Anonymous wrote:
Anonymous wrote:No. Many reasons. First, it's illegal.
Beyond that, this is not the 80's where everyone looks the other way (yes, my and friends' parents bought booze for our graduation parties at their homes). Off the top of my head, you could be liable criminally if your kid let's other drink your purchased booze at school. What if someone drinks, drives, and kills someone, and you provided the alcohol? Further, you could cause the dorm contract to be invalidated, based on the rules in the housing contract you agreed to if it's found in the dorm.
In the 80s (until 1985 in my state and many others) it was legal to drink at age 18. One high school tradition in the 70s and 80s was the 18 year old seniors cutting school early on friends' birthdays to go for a celebratory first drink, such as sharing a 6 pack from the liquor store in the school patking lot.
Have you ever watched "It's a Wonderful Life"? In the beginning when the high school son is getting ready to go to the high school dsnce, the mom warns him not to drink too much. 1930s.

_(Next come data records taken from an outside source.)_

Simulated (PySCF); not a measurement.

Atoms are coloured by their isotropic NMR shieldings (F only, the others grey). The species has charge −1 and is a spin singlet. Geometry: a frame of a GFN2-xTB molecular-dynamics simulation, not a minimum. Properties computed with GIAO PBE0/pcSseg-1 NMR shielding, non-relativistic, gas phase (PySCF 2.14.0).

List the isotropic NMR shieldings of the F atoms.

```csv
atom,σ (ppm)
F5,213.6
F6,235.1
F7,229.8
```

Since it was legal in most states to drink at 18 for most of the 1980s and before, parents and people in general has a much more accepting attitude towards teens drinking, even after the drinking age moved to 21 in the mid 1980s. Parents would do things like buy the celebratory champagne for prom. Our high school tradition and many high school traditions was to give out a commemorative souvenir champagne glass with the prom logo on it to the seniors. I was on the prom committee back in the late 80s, and the high school spirit gear catalogues had pages and pages of themed champagne glasses, next to the pompoms, spirit banners, homecoming tiaras and balloons. These still were sold until at least the early 90s when my younger siblings graduated, nearly a decade after the drinking age was 21.
It was a very different time, and kids were not so bingy and sneaky about alcohol.
While I wouldn't condone my kid slamming down a brewsky on their senior picnic, it was a much more European approach to alcohol than the current model.
I would definitely not buy the booze for a minor now, even as a college dorm warming gift.
Drinking laws are so much stricter now than when we were teens.